Background
When you’re running your own hardware you need to carefully consider disk redundancy. Apart from healthy current backups, disk redundancy is one of the most important things you’ll ever do when running a server setup.
This articles introduces some concepts around RAID, which is what people use for disk redundancy. It also has specific focus on the Broadcom LSI MegaRAID controllers that seems to be universal in data centres for owned / bare metal hardware. Finally the article moves on to help you actively monitor RAID. It doesn’t help you have RAID set up but in the data centre your disks are failing and you’re blissfully unaware. When RAID fails the busy administrator needs to be be acutely aware that they must go and change the disk. This will require a lot of insight into where is what and what is the status.

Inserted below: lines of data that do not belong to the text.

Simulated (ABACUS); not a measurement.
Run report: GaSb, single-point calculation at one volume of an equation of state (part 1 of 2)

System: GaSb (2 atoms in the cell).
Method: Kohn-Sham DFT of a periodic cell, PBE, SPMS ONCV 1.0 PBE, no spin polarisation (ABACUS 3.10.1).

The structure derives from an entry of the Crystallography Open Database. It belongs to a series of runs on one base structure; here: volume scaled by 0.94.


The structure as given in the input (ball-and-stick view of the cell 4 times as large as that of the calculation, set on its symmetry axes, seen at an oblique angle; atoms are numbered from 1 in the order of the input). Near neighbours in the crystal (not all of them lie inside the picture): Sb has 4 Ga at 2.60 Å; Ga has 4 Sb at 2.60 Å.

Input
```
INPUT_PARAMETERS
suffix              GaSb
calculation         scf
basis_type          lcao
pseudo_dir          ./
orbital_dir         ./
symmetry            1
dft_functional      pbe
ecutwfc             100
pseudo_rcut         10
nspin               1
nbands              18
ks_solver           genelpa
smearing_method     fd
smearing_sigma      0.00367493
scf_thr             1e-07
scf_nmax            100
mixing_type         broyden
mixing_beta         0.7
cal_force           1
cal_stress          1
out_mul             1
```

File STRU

Why did we make this article? The reason is there are many concepts and finding good and pertinent information on Google is a mess. Not only does Broadcom have poor documentation, but other articles on the internet is totally overwhelming with technical jargon and lingo whereas the busy administrator just wants to skip to “getting it to work”.
RAID Levels
Let’s start with an important point here, namely a quick summary of RAID levels:
RAID Level | Number of Disks | Use | Comment |
---|---|---|---|
RAID 0 | 2 | Performance (striping) | No redundancy |
RAID 1 | 2 | Redundancy | Mirrored |
RAID 5 | 3 | Performance + Redundancy | Most common because of blend of benefits |
RAID 6 | 4 | Performance + Redundancy | Two disk can fail at the same time. Clearly more expensive. Most reliable if you really think two disk can fail at once. |
RAID 10 | 4 | Performance + Redundancy | Combo of RAID 0 and 1. One disk can fail. |
The most common RAID in our opinion is RAID 5, because it uses the least amount of disk but offers redundancy and performance benefits. Please comment if you have an opinion about this.
Checking your system for RAID
Let’s move on to a few commands that allows one to check what RAID controller is installed.
Here we are checking four systems named P, 7, M, and W.
# lspci | grep -i raid 02:00.0 RAID bus controller: Broadcom / LSI MegaRAID SAS 2108 [Liberator] (rev 05)
# lspci | grep -i raid 17:00.0 RAID bus controller: Broadcom / LSI MegaRAID SAS-3 3108 [Invader] (rev 02)
# lspci | grep -i raid 03:00.0 RAID bus controller: Broadcom / LSI MegaRAID SAS-3 3108 [Invader] (rev 02)
# lspci | grep -i raid 03:00.0 RAID bus controller: Broadcom / LSI MegaRAID SAS 2108 [Liberator] (rev 05)
For reference, all four these servers were ordered across two different data centres over a long period of time.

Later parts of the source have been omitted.